Games People Played


Board games were and still are the backbone of the industry. The excitement of Charles Lindbcrgh’s flight across the Atlantic was captured in a game called Lindy. When everyone seemed fascinated with the ways of wicked Hollywood, the perilous voyage from starlet to stardom was captured in a satirical game called Polly Pickles, Queen of the Movies, in which a little girl from the country tries to find happiness in Tinsel Town. In 1924 Mah-Jongg swept out of the Orient and quickly became the premier fad of the Roaring Twenties. Based on an old Chinese gambling game adapted by James P. Babcock, an American living in Shanghai, Mah-Jongg had been a great favorite of the European clubs in the Orient. Imported to America, it suddenly became not only a success but an absolute rage in this country. Americans paid from four to 150 dollars per set of its intricate compilation of ivory tiles and bamboo counters, and the cry “Pung!” was heard throughout the land. Interior decorators did a tidy business selling customers special Mah-Jongg accessories for parties. Some of the more opulent aficionados had an entire room in their homes redone àla Chine and dressed themselves in Oriental robes just to play. The crash of 1929 hit Mah-Jongg hard, and the fad quickly receded. When George Parker’s nephew Edward, who is now president of the company, joined the firm in 1934, he found hundreds of expensive sets gathering melancholy dust in the company’s Salem warehouse.
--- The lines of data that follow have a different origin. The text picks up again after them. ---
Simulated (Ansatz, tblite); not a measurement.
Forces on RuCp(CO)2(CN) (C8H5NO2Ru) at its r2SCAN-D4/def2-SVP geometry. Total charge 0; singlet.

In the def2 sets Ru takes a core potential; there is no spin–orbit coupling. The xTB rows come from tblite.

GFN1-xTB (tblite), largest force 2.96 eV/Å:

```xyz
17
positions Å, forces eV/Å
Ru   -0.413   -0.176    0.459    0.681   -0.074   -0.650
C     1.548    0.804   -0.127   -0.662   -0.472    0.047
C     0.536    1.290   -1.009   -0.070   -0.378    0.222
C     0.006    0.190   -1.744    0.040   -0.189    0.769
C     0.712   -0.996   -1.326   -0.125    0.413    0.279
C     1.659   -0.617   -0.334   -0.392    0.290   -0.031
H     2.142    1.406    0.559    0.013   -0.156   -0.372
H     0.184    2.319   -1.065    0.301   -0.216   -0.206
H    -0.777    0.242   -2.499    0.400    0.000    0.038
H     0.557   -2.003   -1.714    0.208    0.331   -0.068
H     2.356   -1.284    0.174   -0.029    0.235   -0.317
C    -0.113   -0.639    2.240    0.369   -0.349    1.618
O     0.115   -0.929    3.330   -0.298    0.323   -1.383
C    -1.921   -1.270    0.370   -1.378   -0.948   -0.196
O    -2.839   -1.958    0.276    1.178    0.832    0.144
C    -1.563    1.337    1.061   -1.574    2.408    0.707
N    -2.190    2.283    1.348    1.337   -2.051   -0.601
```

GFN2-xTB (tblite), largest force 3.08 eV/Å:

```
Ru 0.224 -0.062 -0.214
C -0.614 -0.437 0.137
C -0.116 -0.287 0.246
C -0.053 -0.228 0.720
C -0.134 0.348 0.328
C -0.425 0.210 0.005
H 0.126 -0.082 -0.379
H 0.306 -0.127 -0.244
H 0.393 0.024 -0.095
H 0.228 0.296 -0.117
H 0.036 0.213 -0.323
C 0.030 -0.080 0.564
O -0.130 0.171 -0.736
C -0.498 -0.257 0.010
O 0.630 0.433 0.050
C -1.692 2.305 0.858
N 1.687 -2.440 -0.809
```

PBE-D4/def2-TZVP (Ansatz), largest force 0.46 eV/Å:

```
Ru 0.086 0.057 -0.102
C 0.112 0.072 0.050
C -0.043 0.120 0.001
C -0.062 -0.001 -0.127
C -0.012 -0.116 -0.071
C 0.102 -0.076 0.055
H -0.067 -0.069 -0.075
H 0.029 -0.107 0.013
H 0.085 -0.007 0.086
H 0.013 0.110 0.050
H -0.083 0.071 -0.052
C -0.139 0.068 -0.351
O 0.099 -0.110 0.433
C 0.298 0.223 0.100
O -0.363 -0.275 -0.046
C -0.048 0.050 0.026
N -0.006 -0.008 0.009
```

Hard times didn’t doom all board games, however. In fact, it was the Depression that spawned Monopoly, the behemoth of them all. In 1933 Charles Darrow, a one-time heating contract salesman from Germantown, Pennsylvania, was out of work, along with several million other men. To help while away the time until business picked up, Darrow sketched out a game on an oilcloth that covered his kitchen table. Remembering the happy days of the twenties when everyone had money and he could take his family to Atlantic City for holidays, he devised a game based on buying and developing real estate in that Jersey resort, which by then must have seemed as far away as Xanadu. Every space on the track represented some choice snip of Atlantic City property, ending with the famous boardwalk itself. For a few hours a night in the Darrow household he and his friends, clustered around the kitchen table, were no longer leading lives of quiet panic in the Great Depression. They were big-time wheeler-dealers carving out real-estate empires and throwing their cash about as recklessly as any robber baron. Darrow’s friends suggested he try to market his game. He made up a few sets and sold them to department stores in nearby Philadelphia. Encouraged by local sales, Darrow wrote to Parker Brothers, trying to interest them in handling Monopoly nationally.

Edward Parker, then just starting with the company, remembers the day well: “We played it several times, and although we personally enjoyed it, everyone felt it could never be a popular success. It violated several of what we thought were elementary rules for a family game. We always felt that forty-five minutes was about the right length of time for a game, but Monopoly could go on for hours. Also, a game was supposed to have a definite end somewhere. In Monopoly you kept going around and around. The rules, involving mortgages and rents, seemed much too complicated. The decision to turn it down was unanimous.”

A letter was duly dispatched to Darrow refusing his brain child and informing him, “Your game has 52 fundamental errors.” If Darrow had had a steady job at the time, Monopoly might have died right there. But since the game was just about his only asset, he went ahead like a man who invests everything he has putting up a hotel on Baltic Avenue, and continued to peddle his game locally. When Parker Brothers heard that Wanamaker’s in Philadelphia was stocking Monopoly in wholesale lots for the Christmas season, they reconsidered and agreed to take it on.

Apparently unaware of its fiftytwo fundamental errors, Monopoly proved to be an instant Wunderkind. Like the bumblebee, which by all laws of aerodynamics and nature cannot fly but somehow does, Monopoly took glorious wing. In 1935 a new game could break even by selling twenty-five thousand sets. A sale of a hundred thousand gave it the cachet of a runaway best seller. In the first year Parker Brothers sold more than one million sets. Still not believing in his gold mine, George Parker was convinced that the game was a lucky fluke, with no staying power. He sent a memo to his staff to halt all production of Monopoly sets as soon as the pre-Christmas orders were filled. With memories of surplus Mah-Jongg sets undoubtedly clouding his vision, he was determined to cut his inventory for the traditional postholiday lull. Instead, he was swept up in a deluge. During the Christmas season people who received sets for gifts had been playing furiously, and now their friends wanted their own. The Salem office was a madhouse of back orders, and the Parker staff had to stack them in laundry baskets in the hallways while they cranked out new sets. Ever since, Monopoly has been the largestselling game in America, and each year’s sales have outstripped those of the previous one. More than sixty-two million sets have been sold since its debut.